Nvidia’s VRWorks SDK
Since we started with AMD, when we talk about Nvidia’s VRWorks, a lot of this is going to be a rehash. Rather than starting with the big differentiating factor, we’re going to quickly cover the similarities first. There’s not a 1-to-1 mapping between LiquidVR and VRWorks, but at a high level there are several items that largely correlate. Nvidia lists five core features in VRWorks, with four additional “professional” variants of these that apply specifically to Quadro cards, cluster solutions, and other high-end scenarios, so we won’t cover those here.
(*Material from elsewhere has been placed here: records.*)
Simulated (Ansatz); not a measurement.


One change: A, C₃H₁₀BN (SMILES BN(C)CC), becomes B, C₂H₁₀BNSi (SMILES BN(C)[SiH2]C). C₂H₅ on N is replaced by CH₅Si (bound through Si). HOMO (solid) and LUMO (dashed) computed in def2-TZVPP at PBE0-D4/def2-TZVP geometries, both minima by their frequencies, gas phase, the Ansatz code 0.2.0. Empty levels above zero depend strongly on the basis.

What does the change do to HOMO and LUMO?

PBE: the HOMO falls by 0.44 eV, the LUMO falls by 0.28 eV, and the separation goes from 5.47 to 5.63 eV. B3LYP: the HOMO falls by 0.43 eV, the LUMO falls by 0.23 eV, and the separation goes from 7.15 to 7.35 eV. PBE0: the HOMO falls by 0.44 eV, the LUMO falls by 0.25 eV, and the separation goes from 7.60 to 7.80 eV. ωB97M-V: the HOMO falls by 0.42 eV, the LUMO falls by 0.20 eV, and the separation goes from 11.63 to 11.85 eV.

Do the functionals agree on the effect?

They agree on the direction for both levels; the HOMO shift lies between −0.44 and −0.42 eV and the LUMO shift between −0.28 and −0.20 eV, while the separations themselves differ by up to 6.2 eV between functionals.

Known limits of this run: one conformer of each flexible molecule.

First is VR SLI, and all the stuff we said about AMD’s Affinity Multi-GPU a moment ago applies here. You’ve got two eyes and two views to render, so using one GPU per eye is a quick way to nearly double performance, without the latency associated with AFR. The system generates a single command stream for all GPUs, and then affinity masking tells the GPUs which states apply to them, and which ones to ignore. For VR SLI to work, it needs to be integrated into the game engine, and it’s up to the developer to decide how to utilize the GPU resources. There are certain types of work that require duplication (Nvidia mentions shadow maps, GPU particles, and physics), which can reduce the benefits of VR SLI from doubling performance to maybe a 50-70 percent improvement, but it’s still a significant gain.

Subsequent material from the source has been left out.